And anyway, 9.7 miles is the new 8 miles.
It should be pointed out that the original route was around 11.5 miles, but fearing a lynching and possible excommunication, the nameless trail-layers (Blackshaw & Jocys) thought it prudent to shorten the route. Unfortunately this had the effect of adding around 3/4 mile of tarmac to an otherwise green(ish) trail. Tarmac does not go down well with the members of the Tally-Ho!
The more alert members of the Club may have seen a steam locomotive running on the East Lancs Railway line that followed the valley bottom. Those that didn't really should pay more attention.
Then there were steps, loads of them. Up through a wood they went. Not as many steps as at trail from Sheldon, but steps. And steep 'uns at that. At the top of the steps Mark Taylor was seen to slow down, he had sensed the Shoulder of Mutton. Fortunately the rest of his pack dragged him past. Either that or he'd forgotten his money and nobody would stand him a pint.
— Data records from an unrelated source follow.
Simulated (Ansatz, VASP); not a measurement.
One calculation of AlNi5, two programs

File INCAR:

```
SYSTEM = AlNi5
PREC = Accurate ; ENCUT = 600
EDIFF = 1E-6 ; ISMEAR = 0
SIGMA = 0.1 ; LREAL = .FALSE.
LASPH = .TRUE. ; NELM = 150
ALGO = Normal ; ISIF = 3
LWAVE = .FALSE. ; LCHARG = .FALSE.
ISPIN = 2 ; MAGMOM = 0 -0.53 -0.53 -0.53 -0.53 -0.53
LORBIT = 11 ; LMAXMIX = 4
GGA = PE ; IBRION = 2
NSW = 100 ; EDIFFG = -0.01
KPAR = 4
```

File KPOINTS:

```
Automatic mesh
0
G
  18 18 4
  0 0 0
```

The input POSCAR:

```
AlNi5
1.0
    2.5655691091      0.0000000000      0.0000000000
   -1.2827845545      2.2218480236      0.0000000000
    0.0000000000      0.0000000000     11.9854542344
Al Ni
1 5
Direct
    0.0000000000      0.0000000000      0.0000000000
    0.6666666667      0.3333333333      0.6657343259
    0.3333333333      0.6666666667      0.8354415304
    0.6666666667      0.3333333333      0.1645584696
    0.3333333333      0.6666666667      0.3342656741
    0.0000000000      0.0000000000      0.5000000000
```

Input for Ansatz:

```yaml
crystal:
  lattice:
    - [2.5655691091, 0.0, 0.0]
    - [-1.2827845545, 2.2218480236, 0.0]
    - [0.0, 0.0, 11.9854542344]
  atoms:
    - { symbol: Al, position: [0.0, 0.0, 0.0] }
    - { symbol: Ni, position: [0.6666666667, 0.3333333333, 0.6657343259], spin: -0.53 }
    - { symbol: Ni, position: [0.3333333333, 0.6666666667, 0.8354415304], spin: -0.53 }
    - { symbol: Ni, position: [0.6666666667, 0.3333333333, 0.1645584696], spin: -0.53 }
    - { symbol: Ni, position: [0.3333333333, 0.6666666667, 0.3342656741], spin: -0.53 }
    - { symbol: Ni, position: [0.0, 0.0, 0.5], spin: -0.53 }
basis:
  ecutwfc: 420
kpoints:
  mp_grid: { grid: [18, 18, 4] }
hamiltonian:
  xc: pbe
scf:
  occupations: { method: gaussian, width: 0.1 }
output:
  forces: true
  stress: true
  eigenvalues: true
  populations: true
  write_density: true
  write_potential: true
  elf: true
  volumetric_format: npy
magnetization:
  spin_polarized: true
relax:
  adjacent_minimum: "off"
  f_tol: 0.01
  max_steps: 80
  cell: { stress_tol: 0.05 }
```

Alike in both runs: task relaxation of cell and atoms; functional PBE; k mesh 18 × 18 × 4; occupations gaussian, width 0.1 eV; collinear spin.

The trail now went north along Moor Lane, a pleasant track that afforded excellent views over Ramsbottom and the eastern side of the Irwell Valley. Apart from that damned wind farm:
After 1.5 miles of gentle ascent the trail turned west for around 500 yds and suddenly the ascent wasn't gentle any more. Our heroic runners ran up onto Holcombe Moor, famous for soldiers waving red flags and shooting at each other. Fortunately this was the day that had to stay at home with their mums so it was safe. Well it was safe if you weren't John Wilson. He reckoned he'd tripped and fallen, resulting in cuts and bruises. That's what he told me, and why should I disbelieve him? He's a decent bloke after all. Isn't he?
The next couple of miles were without doubt the best of the route, the running was excellent and the views wonderful. It would have been very easy to trip up and fall flat on your face through not looking where you put your feet. If you weren't careful you could end up with a nasty cut on your face and multiple lacerations to your hands, sustained as you tried to arrest your tumble. It's just so easily done.
A bit more tarmac took us past the Hare & Hounds where a beer festival was under way. Taylor M missed this fact. And the pub. He'd not brought his money anyway.
The route now followed part of the course of the Peel Walk towards Brooksbottom, just in time to see the East Lancs Railway vanish into a tunnel. A bridge took our gallant heroes back over the River Irwell and before long the trail was climbing once again, this time through slutchy mud, until....a bit more tarmac.
Eastwood's return to running fitness meant he hadn't much to complain about, other than the tarmac of course. Jenkinson had also been under the weather, a severe bout of Man Flu had slowed him down to the velocity of a speeding bullet. It's good to see such athletes powering through adversity.
A Wells came along as an invited guest runner. I think he enjoyed it. He enjoyed having his Dad buy him beer if nothing else.
The bathing facilities at the Lord Raglan weren't too brilliant. The tin bath was in the brewery – although it might as well have been outside in the car-park, it was adjacent to a large opened door. And the water wasn't too warm. Many members just made do with a quick wipe down rather than a proper bath.
There wasn't really enough to satisfy the appetites of 25 runners who had spent the last couple of hours charging around the Lancashire countryside. There were rumblings (stomachs) and grumblings (the runners). The beer was good though. We'll be fine at the next run – it's from the Crag at Wildboarclough.